Even before President Obama announced his jobs plan this month, DHS was hard at work behind the scenes on a revamp of the EB-5 investor visa program. The investor visa program began with the idea that foreign investors would set up a business in the U.S. and hire employees here, and in exchange they would receive a green card.
Following DHS’s decision to “streamline” the EB-5 process, there has been a blizzard of activity by U.S. lawyers and other promoters of the visas organizing conferences and touting new ventures targeted especially at Chinese investors.
The mechanics of the EB-5 visa program have morphed into a very different approach to attract foreign investors than when the program was created. Instead of setting up an actual business, most EB-5 investors place their money with a DHS approved “regional center” – which could be a private investment firm but can also be the arm of a regional, state, or local economic development agency.

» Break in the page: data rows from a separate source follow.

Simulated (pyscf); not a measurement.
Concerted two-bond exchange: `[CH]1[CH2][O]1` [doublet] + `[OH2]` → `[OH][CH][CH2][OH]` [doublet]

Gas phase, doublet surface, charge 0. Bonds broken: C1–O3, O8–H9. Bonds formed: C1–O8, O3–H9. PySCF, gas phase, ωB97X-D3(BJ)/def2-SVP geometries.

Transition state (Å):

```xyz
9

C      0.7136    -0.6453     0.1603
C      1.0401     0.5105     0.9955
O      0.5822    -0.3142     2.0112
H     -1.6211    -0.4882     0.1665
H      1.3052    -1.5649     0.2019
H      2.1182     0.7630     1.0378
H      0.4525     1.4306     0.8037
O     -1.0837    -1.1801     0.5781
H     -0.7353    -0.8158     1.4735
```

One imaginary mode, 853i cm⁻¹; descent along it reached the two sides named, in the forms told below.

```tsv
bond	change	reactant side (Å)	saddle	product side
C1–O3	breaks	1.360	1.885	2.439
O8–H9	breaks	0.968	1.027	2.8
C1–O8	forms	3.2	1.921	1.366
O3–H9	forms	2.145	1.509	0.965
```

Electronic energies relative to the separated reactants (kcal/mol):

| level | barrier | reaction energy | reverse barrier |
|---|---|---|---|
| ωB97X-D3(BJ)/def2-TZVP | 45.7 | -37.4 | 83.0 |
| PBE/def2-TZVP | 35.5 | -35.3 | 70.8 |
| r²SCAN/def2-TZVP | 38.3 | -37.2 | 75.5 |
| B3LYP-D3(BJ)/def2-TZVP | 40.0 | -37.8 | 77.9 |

EB-5 money is being used not only for investing in new small businesses but is also now being pooled with other investors in large ones such as the new arena for the Sacramento Kings NBA franchise.
Foreign investors looking for a fast-track to residency should examine the track record of the program. An investigation by Reuters last December revealed that barely half of EB-5 applicants eventually got a green card.
The program also raises troubling questions about whether the U.S. is putting residency up for sale. And given the recent history of government directed investment, is it really wise to assume that taxpayer money isn’t involved in loan guarantees or other ways? Furthermore, As Michelle Malkin noted in her column last weekend, “If the feds can’t be trusted to invest government subsidies wisely in American companies, how can they possibly determine which overseas investors will be successful here?”